London's nightlife is popular for Australians. The UK started rolling out their high speed 21CN many years before Australia started the NBN.

These basic rights also transfer automatically to all family members (spouse and children) - an Australian with a second passport is not constrained to living in Australia simply because they are married to somebody who does not have a second passport. As long as they arrive together at a European airport, they can simply show a marriage/birth certificate (in any language) and cross the border immediately, enjoy the same rights as a citizen, including work, study, healthcare and better broadband. No paperwork is necessary, no cottage industry for otherwise unemployable immigration agents, these are basic human rights for those living in Europe.


Eiffel tower: potentially part of the wireless network for France's new 4G internet, potentially two to four times the fixed-line speed planned for Australia's crippled broadband

Uncle Sam wants more Australians

Although it is not widely known, the US has a fast lane for immigration from Australia. The regular programs for skilled visas in the US are usually exhausted every year, whereas 10,000 "E3" class visas for Australians are never fully taken in any year.

Surely it's not that easy to go to the US? It is. To qualify, an Australian only needs a university degree and a suitable job offer. Although the visa is for 2 years, it can be renewed and Australians who meet and marry an American often go on to gain full residence rights or citizenship.

Anything is possible, you could even end up becoming a NASA Astronaut.


San Francisco, home to leading technology professionals and innovators from many countries. Some US cities such as Austin and Kansas City have let Google install fibre to the home, San Francisco could follow

Working holiday schemes are not just for Britain

Most Australians know somebody who went to London on a "working holiday" visa. These visas are not just for the UK and Australia has similar reciprocal programs with many other countries too.

The rules for these schemes are rooted in the industrial age concept of workers with punch cards. Participants are typically limited to work 20 hours per week. Of particular interest for those in IT, such rules are hard to quantify for freelancers, web designers or creative people who earn their living charging fees per-project or undertaking management work without specified working hours.

Although the visas are limited to 4 years, I've heard of Australians benefiting from the open borders of mainland Europe, spending 4 years in one country and then obtaining another 4 year visa for an adjacent country and travelling freely back and forth, building up a business and lifestyle of their own design.

Singapore and Hong Kong

Singapore and Hong Kong have become enormously popular destinations for Australians, particularly those with special skills in IT, finance, engineering and international business.


Singapore is respected as one of the cleanest and most orderly cities in Asia while embracing significant diversity in dining, shopping, leisure and lifestyle possibilities. They have recently boosted speeds to help people get a full 100MBit over fibre. A SIM card with high speed broadband charges SGD 7 (about $5) for 1 Gigabyte.

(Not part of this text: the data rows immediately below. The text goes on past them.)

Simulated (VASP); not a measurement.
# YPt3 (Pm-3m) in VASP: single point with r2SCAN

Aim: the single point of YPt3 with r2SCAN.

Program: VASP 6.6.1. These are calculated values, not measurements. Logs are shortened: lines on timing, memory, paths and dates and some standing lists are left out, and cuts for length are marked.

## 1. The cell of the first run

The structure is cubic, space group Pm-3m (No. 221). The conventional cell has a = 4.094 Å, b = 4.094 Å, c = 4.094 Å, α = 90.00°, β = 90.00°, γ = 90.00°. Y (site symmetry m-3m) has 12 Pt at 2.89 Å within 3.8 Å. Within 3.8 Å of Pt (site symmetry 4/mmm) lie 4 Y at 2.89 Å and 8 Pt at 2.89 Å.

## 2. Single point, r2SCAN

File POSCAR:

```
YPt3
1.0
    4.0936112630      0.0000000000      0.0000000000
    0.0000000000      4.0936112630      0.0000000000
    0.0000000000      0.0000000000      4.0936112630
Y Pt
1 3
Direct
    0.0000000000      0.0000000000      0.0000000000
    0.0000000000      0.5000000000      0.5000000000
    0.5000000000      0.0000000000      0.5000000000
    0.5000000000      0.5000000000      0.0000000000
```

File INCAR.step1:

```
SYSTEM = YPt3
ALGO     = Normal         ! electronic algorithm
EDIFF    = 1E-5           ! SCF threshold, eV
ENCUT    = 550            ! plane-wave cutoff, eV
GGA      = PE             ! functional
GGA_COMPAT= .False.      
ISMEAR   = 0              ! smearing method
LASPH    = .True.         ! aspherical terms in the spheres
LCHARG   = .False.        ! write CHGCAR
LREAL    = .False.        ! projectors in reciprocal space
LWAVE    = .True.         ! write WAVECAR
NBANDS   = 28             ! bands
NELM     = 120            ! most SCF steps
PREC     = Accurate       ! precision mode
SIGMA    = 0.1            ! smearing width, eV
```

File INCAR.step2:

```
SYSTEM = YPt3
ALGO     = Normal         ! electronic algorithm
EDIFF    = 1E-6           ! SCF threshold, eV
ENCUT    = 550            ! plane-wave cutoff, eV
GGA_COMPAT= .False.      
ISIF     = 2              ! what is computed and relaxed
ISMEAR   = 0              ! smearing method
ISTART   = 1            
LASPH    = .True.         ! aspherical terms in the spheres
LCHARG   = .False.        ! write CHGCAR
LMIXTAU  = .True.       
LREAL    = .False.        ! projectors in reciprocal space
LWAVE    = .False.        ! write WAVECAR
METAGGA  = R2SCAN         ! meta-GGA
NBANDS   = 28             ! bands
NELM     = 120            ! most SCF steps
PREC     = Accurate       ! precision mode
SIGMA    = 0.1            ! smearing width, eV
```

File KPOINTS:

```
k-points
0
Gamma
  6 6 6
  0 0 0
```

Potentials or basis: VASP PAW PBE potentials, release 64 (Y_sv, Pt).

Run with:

These are destinations that are more suitable for people already established on their career path. They are not necessarily destinations that a graduate can easily move to. People are measured by their salary and the Government simply assumes that anybody earning a high salary is going to make a valuable contribution to society and they are given a visa in 1 or 2 weeks. Usually 3-5 years employment experience is required before making a move to one of these countries. The Not Ordinarily Resident (NOR) scheme gives some hints about the minimum salary level that ex-pats aim for, many earn significantly more with bonuses, stock programs and properly engineered tax-free offshore pension arrangements.

These countries offer particularly low taxes (around 10%) and great technology. They have some rough edges too: like Europe, spouses are automatically given a visa too, but in contrast, their visa does not permit them to work unless they also work in a profession that is highly paid. Visas are issued quickly but they are also canceled very quickly if the job is terminated or the company goes bust. There have been various stories of people paying the typical 2-month deposit on an appartment in Singapore and then finding that it is forfeited when their job and visa are canceled and they have 4 weeks to leave. The bottom line is that people moving to these locations usually have a wide professional network and confidence to change their job quickly if necessary.

Freestyle immigration and the visa run

Not too long ago I was at a house party in Prague, Czech Republic. Somebody introduced me to some Americans who I was told had similar interests in technology.

They were operating an offshore web site and living very well (if you guessed it is either a gambling, dating or porn web site, you are right, it is one of those). They had spent 10 years in Prague living on tourist visas. Authorities seemed quite happy for them to remain as long as they left every 3 months and spent 1 night abroad, a typical visa run. That could be as simple as a train journey to Vienna, Austria and an overnight stay.


Making a visa run in comfort and style with European railways. The Railjet train pictured includes free wifi, a lot cheaper than the $20 billion Tony Abbott plans to spend rolling out yesterday's technology in Australia

When the EU expanded and more of these eastern European countries abolished border controls, this system became much more convoluted for those who depend on the visa run. However, it remains common in many Asian and Latin American countries and ex-pats continue to live like this.

To make this effective, the ex-pats typically need to have an international private health insurance policy (high quality offshore policies can be found quickly with a search engine) and not aspire to work in a normal 9-5 job.

Conclusion

Young Australians might not want to just consider travel, it may even become unavoidable. The reality is, by 2020, one in three Australians will be a retired baby boomer and one way or another, whichever Government is in office will be unable to avoid taxing those of working age to pay for the health care and pension promises made to older generations. Serious expenditure on public infrastructure such as broadband or high speed rail appears to remain a pipe dream.

Moving abroad, however, has always been fun. Look at the way multinational companies make countries compete to attract their new factories and other projects: why should any individual citizen be any less demanding in choosing where they work, play, surf the net and get the best value for whatever taxes they have to pay?

Some people raise questions of patriotism or responsibility to the nation. Think again. The 200,000 Australians who live abroad or travel extensively make a significant contribution to Australia's international profile, engage in new trade initiatives, bring skills back to Australia and generally represent what our country is really about.